The new monster 821, with its supremely sporty performance and agility, has been designed for maximum riding pleasure. PEAKLIFE takes a closer look at this new beast!
Ducati launches an updated Monster and its arrival has ramifications way beyond the obvious. The debut of the revamped Monster 821 represents a roll of the dice for the Italian company’s management. They are counting on it remaining the best-selling model of any across their entire six-platform lineup. The Monster 821 is not an all-new model. Rather, it is a new engine variant. The 821 badging denotes the engine’s cubic capacity. What is worth mentioning here is that after the Monster 1200, the 821’s is the second motor to get liquid-cooling. The engine is, of course, not all-new. It was first featured in the Hypermotard, but it has been tweaked to suit the Monster’s nature.
Looks and Styling:
The Monster 821 follows trademark design cues of the Monster family, with a muscular, sporty line, characterized by the L-twin engine and unique exposed steel trellis frame. The imposing 17.5-litre sculpted metal tank presents a muscular image, emphasized by a narrow waistline and a compact headlamp, giving a friendly full frontal appearance. The design of the new Monster 821 is 100% Monster. The volumes, silhouette, tank, and headlight are true to the original lines of the bike born in 1993 but revisited with a modern flair. The iconic and unmistakable tank also comes with a fastening hook, just like the first Monster.
Engine and Gearbox:
Powering the Monster 821 is a new Testastretta 11 degree 821.1cc L-Twin, which makes 112PS at 9250rpm and maximum torque of 89.2Nm at 7750rpm. The tubular steel trellis frame is attached to the cylinder heads of the Testastretta engine, a method pioneered on the Panigale. The Ducati Safety Pack concept on the Monster 821 incorporates three-level ABS and eight-level Ducati Traction Control (DTC). The Monster also offers a choice of three pre-set Riding Modes: Sport, Touring, and Urban. Each Riding Mode is pre-programmed to instantly change engine character, ABS and traction control intervention – even while riding.

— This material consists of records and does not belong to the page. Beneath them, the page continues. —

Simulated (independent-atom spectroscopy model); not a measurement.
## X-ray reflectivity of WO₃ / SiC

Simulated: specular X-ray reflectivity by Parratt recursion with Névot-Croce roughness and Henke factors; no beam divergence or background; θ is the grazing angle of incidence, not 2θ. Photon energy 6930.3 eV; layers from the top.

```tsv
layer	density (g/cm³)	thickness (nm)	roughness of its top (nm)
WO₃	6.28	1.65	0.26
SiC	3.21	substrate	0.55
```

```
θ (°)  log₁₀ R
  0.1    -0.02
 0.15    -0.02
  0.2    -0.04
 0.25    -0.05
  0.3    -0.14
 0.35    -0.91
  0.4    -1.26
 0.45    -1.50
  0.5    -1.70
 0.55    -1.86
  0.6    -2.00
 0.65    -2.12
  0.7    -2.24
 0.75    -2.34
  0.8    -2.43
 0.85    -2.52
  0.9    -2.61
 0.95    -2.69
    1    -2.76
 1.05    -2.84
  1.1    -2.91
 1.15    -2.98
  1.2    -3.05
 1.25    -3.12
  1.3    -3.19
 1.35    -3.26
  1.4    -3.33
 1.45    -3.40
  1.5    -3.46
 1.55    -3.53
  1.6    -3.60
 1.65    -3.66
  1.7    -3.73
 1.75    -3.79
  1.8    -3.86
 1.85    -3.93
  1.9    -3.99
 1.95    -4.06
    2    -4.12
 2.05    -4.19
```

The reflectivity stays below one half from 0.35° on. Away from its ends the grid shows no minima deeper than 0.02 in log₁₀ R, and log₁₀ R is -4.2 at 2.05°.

There are a few other useful changes. The previous 821’s foot pegs were a single-unit design but are now separate for more ground clearance and a more premium look, and the rear tyre is now a more commonly found size (180/55). Under the seat, you’ll find a USB socket for charging your phone or GPS device. A Ducati Multimedia System optional upgrade enables syncing your phone up to the Monster 821 to take calls, as well as control your music on the move.
Firing the Monster 821, into life starts with a pleasing soundtrack from the asymmetrical exhaust. As it complies with the latest Euro4 regulations, it’s quieter than the outgoing model, but still plenty loud and bassy enough to create a sense of occasion.
It’s fairly obvious that the previous Monster 821 was already a very good bike, to begin with, and the new Monster 821 is more about refinement than all-out change. With the electronic upgrades, tweaked design and top-notch build quality, Ducati hasn’t rocked the boat – and that’s just fine because it didn’t need rocking anyway.
Undeniably there are more exciting, higher specification bikes in its peer group, but none of them get to wear the Monster badge or come with such heritage – nor that yellow paint job.